Pairing Floral notes can be tricky. I knew I needed something that would be fairly loud in flavour, PLUS compliment the floral notes which isn’t as easy as it sounds. Something too bitter like Campari can be unforgiving, and not knowing the exact sweetness of this Jam is another issue to deal with. That’s when I brought out the Pimms. I knew it would go well with citrus and with a touch of floral, this may actually work!

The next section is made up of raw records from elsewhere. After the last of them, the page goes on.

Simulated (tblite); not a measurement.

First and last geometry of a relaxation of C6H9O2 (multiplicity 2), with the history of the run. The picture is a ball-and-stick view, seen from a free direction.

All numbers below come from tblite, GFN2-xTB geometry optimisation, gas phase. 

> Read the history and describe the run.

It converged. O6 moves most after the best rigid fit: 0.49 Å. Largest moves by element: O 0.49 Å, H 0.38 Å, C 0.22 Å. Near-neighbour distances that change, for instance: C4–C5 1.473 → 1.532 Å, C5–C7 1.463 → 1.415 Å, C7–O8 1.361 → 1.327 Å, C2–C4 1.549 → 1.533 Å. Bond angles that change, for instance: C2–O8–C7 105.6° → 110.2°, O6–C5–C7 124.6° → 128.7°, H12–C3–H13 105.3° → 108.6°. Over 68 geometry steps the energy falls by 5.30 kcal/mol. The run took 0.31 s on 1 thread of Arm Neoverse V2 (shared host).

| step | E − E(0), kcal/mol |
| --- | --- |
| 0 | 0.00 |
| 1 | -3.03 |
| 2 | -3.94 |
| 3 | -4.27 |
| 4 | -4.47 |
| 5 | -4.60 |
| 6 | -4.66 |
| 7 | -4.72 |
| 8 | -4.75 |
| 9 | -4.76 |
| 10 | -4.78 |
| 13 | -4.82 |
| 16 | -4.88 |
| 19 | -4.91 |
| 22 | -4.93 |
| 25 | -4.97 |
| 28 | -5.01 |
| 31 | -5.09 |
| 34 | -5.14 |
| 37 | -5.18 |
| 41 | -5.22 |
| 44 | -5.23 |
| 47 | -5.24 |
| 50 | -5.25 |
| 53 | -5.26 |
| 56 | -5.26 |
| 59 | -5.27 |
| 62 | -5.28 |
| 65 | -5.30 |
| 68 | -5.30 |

Must knows when it comes to Jam in Cocktails
The thing with using Jam in cocktails is to have some flexibility. All jams are different. Some sweeter, more tart, more vicious than others, so here’s what you have to make sure of:
- Shake up this cocktail VIGOROUSLY. You want to make sure you can break down any consistency of the jam so that it’s evenly distributed within the cocktail.
- Less is more. Don’t go overboard with the Jam. Remember you can always add more to the cocktail, but removing it will cause a lot more problems!
- Don’t be afraid to add sugar! Yes that’s right. Even a simple dash of simple syrup or say Grand Marnier can go a long way. This is all dependent on your jam.
- Double Strain – You really don’t want any pieces floating in your cocktail. Try to refine it by double straining for the ultimate sip
Since I didn’t have the Prickly Pear Jam, I used what I had, which was Raspberry Jam. It was delicious, and this cocktail is fairly forgiving that you can mix with a number of different flavours. Say a Strawberry and Rhubarb flavour, or blueberry! Let me know what you experiment with at home.
Tequila, Tequila, Tequila
Even though it’s Gin and Tonic Day, so many of you reached out wanting a Tequila. For this cocktail, I kept with the classic Blanco. I tend to save my Reposado’s and Anejo’s for fancy stirred, spirit forward cocktails.
And folks, that’s pretty much it! Again, this is a cocktail that I ENCOURAGE YOU to experiment with because they won’t all be the same. Would love to hear what everyone creates here!
Tequila Jam Session
We're bringing together a Blanco Tequila, Pimms and Jam together in this delicious shaken creation.
– Difficulty: Intermediate
- 1.5 oz Blanco Tequila El Tequileno Used Here
- 0.5 oz Pimms
- 1 large spoon Jam Raspberry Jam used here
- 1 oz Lemon Juice
- 1 dash Grand Marnier *Optional
Add all your ingredients to a shaker and give this a VIGOROUS shake so the jam will completely break down.
Double Strain over a few cubes and enjoy!
Remember, this is a cocktail that I encourage you to play around with the ratios as all Jams are different! Let me know what you end up creating!